All Products
Search
Document Center

Tair (Redis® OSS-Compatible):Troubleshoot high CPU utilization on a Tair instance

Last Updated:Oct 30, 2024

In most cases, you can attribute an increase in the CPU utilization of a Tair (including Redis Open-Source Edition) instance to the following causes: high-concurrency and high-throughput applications, unexpectedly high workloads, and improper resource usage. High-concurrency and high-throughput applications consume more CPU resources. If the CPU utilization is within the capacity of the system, the increased CPU activity is considered normal. If the Tair instance does not have sufficient CPU resources to meet the business requirements, you can increase the number of shards or replicas or upgrade the instance to a Tair (Enterprise Edition) instance to alleviate resource bottlenecks. In addition, the improper use of resources such as CPU-intensive commands, hotkeys, and large keys can result in abnormally high CPU utilization. If the average CPU utilization is higher than 70% and the average peak CPU utilization within a 5-minute period is higher than 90%, the stability of the application may be affected. You must pay close attention to and troubleshoot this issue.

What factors can cause an abnormal increase in CPU utilization?

  • CPU-intensive commands: commands that have a time complexity of O(N), where N is a large value. Examples: KEYS, HGETALL, MGET, MSET, HMSET, and HMGET. In most cases, a command that has a higher time complexity consumes more CPU resources. This increases CPU utilization.

    If Tair runs CPU-intensive commands, pending requests accumulate in the queue due to single-threading. This slows down the response of applications. In specific cases, a Tair instance may be overwhelmed by pending requests. An application may be disconnected due to these requests timing out. In addition, requests may be directly forwarded to backend databases and cause a cache avalanche.

    Note

    For information about the time complexity of each command, visit the Redis official website.

  • Hotkeys: If a single key or a subset of keys is accessed more frequently than other keys, a possible reason is that one or more hotkeys were generated. Hotkeys can consume a substantial amount of CPU resources of Tair. This affects the access latency of other keys. If hotkeys in a cluster instance are concentrated on specific data shards, CPU utilization skew may occur. In this case, the CPU utilization of specific shards is much higher than the CPU utilization of other shards.
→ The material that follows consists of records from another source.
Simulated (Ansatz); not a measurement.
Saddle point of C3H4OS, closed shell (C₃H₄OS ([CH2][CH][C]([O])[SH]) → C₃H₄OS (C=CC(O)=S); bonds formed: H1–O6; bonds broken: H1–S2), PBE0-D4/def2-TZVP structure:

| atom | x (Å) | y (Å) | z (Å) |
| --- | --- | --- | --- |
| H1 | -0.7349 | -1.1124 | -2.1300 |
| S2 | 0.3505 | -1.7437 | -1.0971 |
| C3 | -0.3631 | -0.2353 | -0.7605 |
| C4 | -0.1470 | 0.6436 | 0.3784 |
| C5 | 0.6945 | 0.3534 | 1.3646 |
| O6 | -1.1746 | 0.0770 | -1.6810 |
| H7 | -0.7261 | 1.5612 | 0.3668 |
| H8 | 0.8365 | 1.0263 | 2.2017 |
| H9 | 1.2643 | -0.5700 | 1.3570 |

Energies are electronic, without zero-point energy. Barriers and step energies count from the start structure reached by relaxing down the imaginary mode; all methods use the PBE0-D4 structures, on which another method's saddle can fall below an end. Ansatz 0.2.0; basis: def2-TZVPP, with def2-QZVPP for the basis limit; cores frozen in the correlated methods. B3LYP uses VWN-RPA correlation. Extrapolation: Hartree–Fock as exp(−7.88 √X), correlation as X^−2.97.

  • Large keys: Large keys consume more memory. Access to large keys significantly increases the CPU load and traffic of Tair. Large keys are more prone to becoming hotspots, which can result in high CPU utilization. If large keys are concentrated on specific data shards, the CPU utilization, bandwidth usage, and memory usage may be skewed.

  • Short-lived connections: Frequent establishment of connections can lead to a substantial consumption of resources on a Tair instance due to the overhead associated with connection handling.

  • AOFs: By default, append-only file (AOF) persistence is enabled for Tair instances. If an instance is under heavy load, writing data to AOFs leads to increased CPU utilization and higher overall response latency of the instance.

Scenarios of high CPU utilization

The following scenarios may result in high CPU utilization:

Take appropriate measures to reduce the CPU utilization based on the scenario.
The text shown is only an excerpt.